What I mean to say is that it seemed that an awful lot of unnecessary energy was expended and to no specific end. Throughout Tchaikovsky’s
4th Symphony on Tuesday, I kept wondering why the ensemble was so infernally loud. Did they not get the memo about the hall's acoustics? You’d think they were playing in some large abandoned concrete warehouse like say, a Home Depot or Avery Fisher Hall. Really though, it’s unfair to criticize any performance of Tchaikovsky as histrionic. Subtlety is not really a quality much in demand in this musical neck of the woods.
But I think it more fair to criticize their performance of Mozart's
Sinfonia Concertante in E-flat major which I got the unpleasant experience of having to sit through twice. The ensemble repeated the work on Wednesday when the originally scheduled appearance of Matthias Goerne, the one real reason to see Wednesday's performance to begin with, was canceled due to a family emergency. This take on Mozart was so blissfully ignorant of the last 25 years of the period practices movement that all that remained was the Mozart equivalent of today's
Playboy Magazine - everything is so air-brushed and soft lit that anything once remotely arousing is now dead and lifeless. Where is Nikolas Harnoncourt when you need him?
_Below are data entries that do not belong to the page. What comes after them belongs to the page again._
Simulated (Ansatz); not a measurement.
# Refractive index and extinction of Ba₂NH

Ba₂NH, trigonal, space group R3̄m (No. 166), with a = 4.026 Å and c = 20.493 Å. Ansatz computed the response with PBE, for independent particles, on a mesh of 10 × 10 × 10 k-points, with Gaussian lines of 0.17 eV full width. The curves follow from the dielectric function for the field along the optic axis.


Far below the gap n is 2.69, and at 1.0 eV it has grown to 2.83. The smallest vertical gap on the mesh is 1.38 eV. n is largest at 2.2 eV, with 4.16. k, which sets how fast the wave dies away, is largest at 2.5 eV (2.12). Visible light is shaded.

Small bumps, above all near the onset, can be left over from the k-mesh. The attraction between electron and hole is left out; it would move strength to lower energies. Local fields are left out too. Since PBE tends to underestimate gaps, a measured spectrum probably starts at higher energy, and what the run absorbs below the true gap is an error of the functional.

Of course there were some very good moments, too. The second evening opened up with a serviceable rendition of Schoenberg's
Chamber Symphony No.1 despite the hard-swallow look on many of the players faces. The real gem however was the final piece, Brahm's
First Symphony. Suddenly and unexpectedly, the group hit its stride by either choice or accident and for one brief moment it was possible to harken back to sunnier days for the group and remember how affecting and moving they can still be. Goerne would have been better, but he'll be back in LA next year if all goes off as planned.